The Barometer was awaiting the opening of the doors to the mighty Planet Fitness gym, you know, the alleged “Judgement-free zone.” The English spelling of “Judgment” in the United States will not be corrected because as a Planet Fitness manager responded to the Barometer as she raised the issue, “It was judgmental to point out a spelling error.” Ah, alert the National Spelling Bee folks for the rules must change.
A gentleman also awaiting fitness on his own planet began espousing his political views, as he always does when we are found together at the locked door. He explained to us that New York was going to indict Trump and his company and added, “I hope he goes to jail and that they lock him up for life.” Seemed a little harsh for an income tax issue involving executive perquisites. And Trump was not the one who got the perks.
Then came the New York Racing Commission banishing Bob Baffert from racing in New York because of allegations of cheating (i.e., his winning horse in the Kentucky Derby had banned substances that showed up in a post-race drug test). Bob Baffert is one who gets as close to the line as a human being can get and sometimes his toes cross over that line. His autobiographical book has some frightening admissions about his behaviors in the climb to the top. The worst part about the admissions is that he seems to have no self-awareness that his book includes such admissions.

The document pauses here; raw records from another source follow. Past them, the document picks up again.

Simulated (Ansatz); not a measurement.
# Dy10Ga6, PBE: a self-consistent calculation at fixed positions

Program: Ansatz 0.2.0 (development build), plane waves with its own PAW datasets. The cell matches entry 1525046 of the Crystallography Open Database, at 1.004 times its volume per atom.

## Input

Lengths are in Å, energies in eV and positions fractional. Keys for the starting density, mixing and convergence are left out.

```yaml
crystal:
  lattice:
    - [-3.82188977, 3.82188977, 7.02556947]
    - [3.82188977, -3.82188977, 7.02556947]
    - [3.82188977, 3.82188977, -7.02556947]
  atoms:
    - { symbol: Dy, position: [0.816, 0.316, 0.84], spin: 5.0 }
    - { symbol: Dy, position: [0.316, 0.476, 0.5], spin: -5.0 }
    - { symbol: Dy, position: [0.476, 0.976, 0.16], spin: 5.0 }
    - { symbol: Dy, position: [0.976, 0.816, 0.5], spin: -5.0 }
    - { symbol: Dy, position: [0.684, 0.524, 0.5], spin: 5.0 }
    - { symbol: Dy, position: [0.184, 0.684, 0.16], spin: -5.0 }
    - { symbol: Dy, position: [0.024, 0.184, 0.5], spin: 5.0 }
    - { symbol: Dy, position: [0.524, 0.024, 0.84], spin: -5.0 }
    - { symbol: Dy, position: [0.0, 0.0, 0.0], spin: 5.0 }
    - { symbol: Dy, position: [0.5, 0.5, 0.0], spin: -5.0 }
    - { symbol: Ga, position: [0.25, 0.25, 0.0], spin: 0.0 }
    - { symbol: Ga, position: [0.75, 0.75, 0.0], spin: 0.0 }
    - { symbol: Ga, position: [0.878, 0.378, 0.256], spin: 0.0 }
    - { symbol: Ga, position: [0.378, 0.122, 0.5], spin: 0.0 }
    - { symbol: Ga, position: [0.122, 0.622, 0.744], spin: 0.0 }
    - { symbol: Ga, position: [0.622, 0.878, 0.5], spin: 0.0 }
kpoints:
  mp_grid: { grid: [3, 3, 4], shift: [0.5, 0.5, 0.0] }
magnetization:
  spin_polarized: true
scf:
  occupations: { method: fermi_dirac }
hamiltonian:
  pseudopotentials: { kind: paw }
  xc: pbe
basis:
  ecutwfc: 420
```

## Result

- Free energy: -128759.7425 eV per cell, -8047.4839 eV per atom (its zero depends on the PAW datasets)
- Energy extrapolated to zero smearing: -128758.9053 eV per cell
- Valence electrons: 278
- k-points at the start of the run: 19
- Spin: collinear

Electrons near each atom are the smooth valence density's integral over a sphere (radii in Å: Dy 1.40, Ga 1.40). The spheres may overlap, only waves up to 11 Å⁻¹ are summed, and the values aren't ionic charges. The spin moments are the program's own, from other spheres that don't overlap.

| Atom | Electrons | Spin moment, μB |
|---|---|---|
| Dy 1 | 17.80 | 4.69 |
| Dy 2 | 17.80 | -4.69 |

Nonetheless, a New York court has lifted the Baffert suspension because he was suspended without a chance to be heard. Like the Planet-Fitness zealot, emotions often kick in and the powerful and those who wish they had power want those they believe to be bad out and now! Baffert was banned without an evidentiary hearing. He was banned because so many in the sport have strong feelings about him and allegations of his cheating. Off with his head!
There are similar (stronger?) feelings about former President Trump. He is already out of office but many want him banished from life for life. In the words of so many defenders of rights in different context, “This is not who we are.”
This is a nation of due process. This is a nation that subscribes to the notion Benjamin Franklin articulated as follows, “That it is better 100 guilty Persons should escape than that one innocent Person should suffer.” Franklin called it “a Maxim that has been long and generally approved.” He was referring to similar statements by Voltaire and Blackstone (although Blackstone limited his swath to ten going free).
A longstanding maxim across religions and ethics scholars is that we should treat others as we would want to be treated. Regardless of what Baffert or Trump may or may not have done, they need their chances to be heard. That chance to be heard is a small price for a society to pay to be certain that they are not mistaken in their perceptions and beliefs. Due process is the protection against emotional swings that pass judgment without even being willing to listen to the defenses, explanations, or facts those charged wish to share.